Bentt will have taken the British Board of Control's mandatory skull X-ray upon arrival, but it is not known whether the Board was alerted to the ominous background.

Punches that had not bothered journeymen losers such as Everett 'Big Foot' Martin had a wrecking effect on Bentt. Somewhere along the way of a 15-year boxing career and 190 bouts, almost all of them in the world of top international amateur competition where boxers are not afforded the protection of professional match-makers, Bentt had evidently lost the ability to absorb all but the most innocent of punches.

The fragments that pointed to Bentt's terrible flaw, with hindsight, present something of a fuller if still incomplete picture: the knock-out defeat to a supposed light puncher, Jerry Jones, on his debut; the sporadic ring appearances thereafter, and then only against the rankest opposition until his WBO chance against Tommy Morrison last autumn; the overlooked fact that Bentt was himself virtually out on his feet when he nailed Morrison; the stories of Bentt being knocked out in sparring when preparing for Hide.

The portrait that now comes through is not of the cocky pre-fight favourite, but of a man wrestling with a dreadful secret, deluding perhaps even himself, and understandably determined to cash in before he was found out.

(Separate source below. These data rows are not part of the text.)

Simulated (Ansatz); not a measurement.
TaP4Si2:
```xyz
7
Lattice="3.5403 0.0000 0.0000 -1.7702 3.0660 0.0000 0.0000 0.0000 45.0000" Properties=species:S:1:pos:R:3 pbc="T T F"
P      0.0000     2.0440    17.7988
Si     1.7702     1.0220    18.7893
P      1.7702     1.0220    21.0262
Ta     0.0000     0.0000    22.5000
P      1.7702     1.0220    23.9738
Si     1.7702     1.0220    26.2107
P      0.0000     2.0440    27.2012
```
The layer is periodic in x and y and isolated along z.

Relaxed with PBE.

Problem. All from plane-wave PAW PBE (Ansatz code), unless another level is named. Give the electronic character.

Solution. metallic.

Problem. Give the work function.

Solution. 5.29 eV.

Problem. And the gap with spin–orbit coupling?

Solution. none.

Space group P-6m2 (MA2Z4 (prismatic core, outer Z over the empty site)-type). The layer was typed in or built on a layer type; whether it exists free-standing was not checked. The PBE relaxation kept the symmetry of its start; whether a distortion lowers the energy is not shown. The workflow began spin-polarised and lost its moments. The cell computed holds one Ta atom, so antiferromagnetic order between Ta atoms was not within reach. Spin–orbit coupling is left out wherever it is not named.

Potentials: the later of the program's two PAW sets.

His manager, Stan Hoffman, said: 'I could see there was something wrong. A fighter gets ready for a fight, goes in the ring and within the first minute or two someone like myself can see that he's not doing those things that he'd been trained all his life to do.' At the end of the first, Bentt was asked by his corner what was wrong. He replied: 'I don't know. I can't get off.'

It is a shame that Hide's victory will inevitably lose stature, for he fought the perfect tactical fight. Aware that Bentt had been genuinely needled by their pre-fight brawl at a press conference, he refused to be goaded into a punch-up and taunted Bentt by staying mainly out of range before catching him unawares in the third. 'When you fight me you're fighting a ghost,' he said. 'I'm not there to be hit.'

Despite this traditional hyperbole Hide has an unusual background for a performer in a poor man's sport. Born in Nigeria, he was adopted and brought up by a middle-class Norwich family and attended public school. There, his idol was Frank Bruno and Hide says he cried the night that Bruno was knocked out by Tim Witherspoon.

As the new champion ascends to Bruno-style pay-days, he may wonder quite what he has got into.